Real-time Photorealistic Dynamic Scene Representation and Rendering with 4D Gaussian Splatting
摘要
评审与讨论
This work is on dynamic scene representation and rendering. The authors extend Gaussian Splatting to dynamic scenes by extending the 3D Gaussian formulation with , along with 4D spherindrical harmonics. Experiments are conducted on Plenoptic Video and D-NeRF dataset and demonstrate the effectiveness of the proposed method: more realistic and faster. Analysis shows that some primitive underlying 3D movement can be captured.
优点
- The extension of 3D Gaussian for dynamic scenes. It allows using 3D Gaussian to render dynamic scenes realistically.
- Overall the paper is clearly written and well explained in the motivation, design and implementation.

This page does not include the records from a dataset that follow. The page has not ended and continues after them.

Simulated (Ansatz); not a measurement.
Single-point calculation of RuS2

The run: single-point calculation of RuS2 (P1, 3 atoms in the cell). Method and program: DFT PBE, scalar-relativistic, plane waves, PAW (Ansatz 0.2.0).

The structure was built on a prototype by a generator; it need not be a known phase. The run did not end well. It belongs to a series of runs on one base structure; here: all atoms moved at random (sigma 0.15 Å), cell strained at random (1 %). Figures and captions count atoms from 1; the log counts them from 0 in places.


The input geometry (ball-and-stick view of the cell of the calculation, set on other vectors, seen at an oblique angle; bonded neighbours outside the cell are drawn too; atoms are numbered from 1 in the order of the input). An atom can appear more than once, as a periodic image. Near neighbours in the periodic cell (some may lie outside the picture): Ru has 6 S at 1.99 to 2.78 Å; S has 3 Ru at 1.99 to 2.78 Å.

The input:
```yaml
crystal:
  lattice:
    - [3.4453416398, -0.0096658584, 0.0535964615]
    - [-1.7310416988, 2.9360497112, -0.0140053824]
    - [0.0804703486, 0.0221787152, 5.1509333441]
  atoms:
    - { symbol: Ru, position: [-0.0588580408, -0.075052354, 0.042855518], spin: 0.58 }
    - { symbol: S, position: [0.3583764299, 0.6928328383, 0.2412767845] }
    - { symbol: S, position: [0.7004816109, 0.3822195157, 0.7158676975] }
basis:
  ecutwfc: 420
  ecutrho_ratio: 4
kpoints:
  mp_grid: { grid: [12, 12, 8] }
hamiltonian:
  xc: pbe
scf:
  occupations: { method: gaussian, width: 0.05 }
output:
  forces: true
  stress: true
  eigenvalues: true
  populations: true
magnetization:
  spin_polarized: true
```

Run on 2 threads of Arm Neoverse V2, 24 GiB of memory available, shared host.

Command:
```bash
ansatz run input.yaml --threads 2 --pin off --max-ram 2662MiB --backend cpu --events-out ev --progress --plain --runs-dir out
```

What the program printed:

- Superior results compared to very recent SOTA methods include K-Planes, HexPlanes. Higher realism and speed.
缺点
- Concerns Regarding Novelty:
- The enhanced speed and realism seem to be primarily attributed to the power of Gaussian splatting, rather than the novel modules introduced.
- The implementation of 4D spherical harmonics appears to offer only a marginal improvement, as evidenced by the mere +0.2 PSNR increase in Table 3.
- The inclusion of time (t) in addition to spatial dimensions in the Gaussian model appears to be a straightforward extension, akin to extending TensoRF’s triplanes to K-planes.
- Modeling Concerns:
- I have reservations about the authors’ approach of modeling the 4D Gaussian by treating space (xyz) and time (t) equally. This seems to suggest that each Gaussian fades in, peaked at and out, as indicated by the term in Equations 4 and 10. This is not grounded in physical reality, where Gaussians are expected to move through space rather than appearing and disappearing abruptly.
- Consequently, I think this extension mainly increases the model’s capacity to incorporate time and I question whether the proposed approach can yield consistent results in more complex scenarios (e.g., higher moving speeds, sparse observations).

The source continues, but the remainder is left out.